I thought I was going to get my hands on a 203a for about 850, but the seller had a bad reputation for never shipping the products he sold.
The early Polymoog 203A used a Faratron power supply that had an etch error on the PC board, thus it was vulnerable to malfunction.
Later 203A used a Moog power supply that was a lot better. Look for one with serial 3900 and higher, and you should be safe. I have a late model 203A and gigged with it for four years with zero problems. Now it resides in my studio but has some minor problems. But I do agree that resurrecting a 203A quickly reaches the point of diminishing returns. Not many scavengeable parts other than slidepots, a pair of UA726s, TOS ICs, and 3080s.

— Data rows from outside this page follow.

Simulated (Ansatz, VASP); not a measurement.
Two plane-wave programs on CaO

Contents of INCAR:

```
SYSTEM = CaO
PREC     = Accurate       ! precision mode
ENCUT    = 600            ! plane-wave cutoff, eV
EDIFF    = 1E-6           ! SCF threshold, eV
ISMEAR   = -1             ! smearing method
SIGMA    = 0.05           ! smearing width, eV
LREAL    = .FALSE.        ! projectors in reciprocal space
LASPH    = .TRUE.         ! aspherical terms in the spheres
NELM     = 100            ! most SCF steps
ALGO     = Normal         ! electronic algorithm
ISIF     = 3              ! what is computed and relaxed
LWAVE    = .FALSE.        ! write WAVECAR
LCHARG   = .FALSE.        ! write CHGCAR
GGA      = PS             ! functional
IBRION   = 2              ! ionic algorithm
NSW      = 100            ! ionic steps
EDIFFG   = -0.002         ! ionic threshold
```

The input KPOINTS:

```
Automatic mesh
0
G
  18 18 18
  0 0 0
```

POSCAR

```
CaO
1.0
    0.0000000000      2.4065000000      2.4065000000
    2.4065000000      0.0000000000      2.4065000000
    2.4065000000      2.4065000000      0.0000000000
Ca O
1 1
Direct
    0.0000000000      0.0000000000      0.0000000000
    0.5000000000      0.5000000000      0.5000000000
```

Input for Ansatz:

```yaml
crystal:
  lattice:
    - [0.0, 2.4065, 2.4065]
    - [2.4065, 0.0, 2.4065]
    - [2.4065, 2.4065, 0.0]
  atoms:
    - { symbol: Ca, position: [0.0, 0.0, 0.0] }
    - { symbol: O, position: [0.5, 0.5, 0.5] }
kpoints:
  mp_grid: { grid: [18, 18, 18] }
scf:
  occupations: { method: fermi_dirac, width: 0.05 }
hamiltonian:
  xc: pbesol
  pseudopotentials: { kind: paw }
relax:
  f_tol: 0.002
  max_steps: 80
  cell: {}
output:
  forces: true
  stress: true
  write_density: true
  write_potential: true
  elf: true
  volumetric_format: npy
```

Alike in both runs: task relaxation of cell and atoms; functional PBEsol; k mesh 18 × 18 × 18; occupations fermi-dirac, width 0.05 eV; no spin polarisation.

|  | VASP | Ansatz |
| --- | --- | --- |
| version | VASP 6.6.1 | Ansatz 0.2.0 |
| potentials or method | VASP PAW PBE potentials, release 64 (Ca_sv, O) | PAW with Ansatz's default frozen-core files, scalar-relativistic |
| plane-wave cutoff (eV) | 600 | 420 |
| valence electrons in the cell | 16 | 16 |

Frankly, the Polymoog (synth or keyboard version) is a piece of unreliable engineering crap anyway. It’s the first of Dave Luce’s failures. An organ in disguise. Even Bob Moog himself sort of dismissed it by saying, and I quote him “When Dave Luce’s Polymoog got into production, it needed 300 engineering changes! It was a mass of internal circuits.”. He probably wanted to say “a mess of internal circuits” but kept it polite. (cited from an article written by Bob in the book “Vintage Synthesizers” by Mark Vail)
The only thing going for it is that it has the patented ladder filter and is polyphonic. But we all know what eventually happens to octave dividers over time…they fail.
Over the last week I got my Micro restored and modified. I got to see and play several of the original Moog lineup (MIni, Multi, Prodigy, both versions of the poly) and others (arp odyssey, solina, prophet 5 the list goes on and on) and I was very impressed with the sound and feel of the Polymoog. This wasn’t 100% yet but I have read so much about how crappy they are and how awful they sound but I think they sound great and I wouldn’t mind owning one even with the caveats.
Like blonds, Steinways and Gibsons, not all Polymoogs are the same.
and I wouldn’t mind owning one even with the caveats.
You don’t know all the caveats.
Not trying to be hostile, but making a judgment that all of a certain thing is ok because you’ve tried one isn’t the best way to judge them all.
The people that have expressed their negativity towards the PM were likely being honest.
While it’s subjective as to what “awful” sounds like, the PM’s lack of reliability is well-known.
The PM you just played was at a service tech’s, no?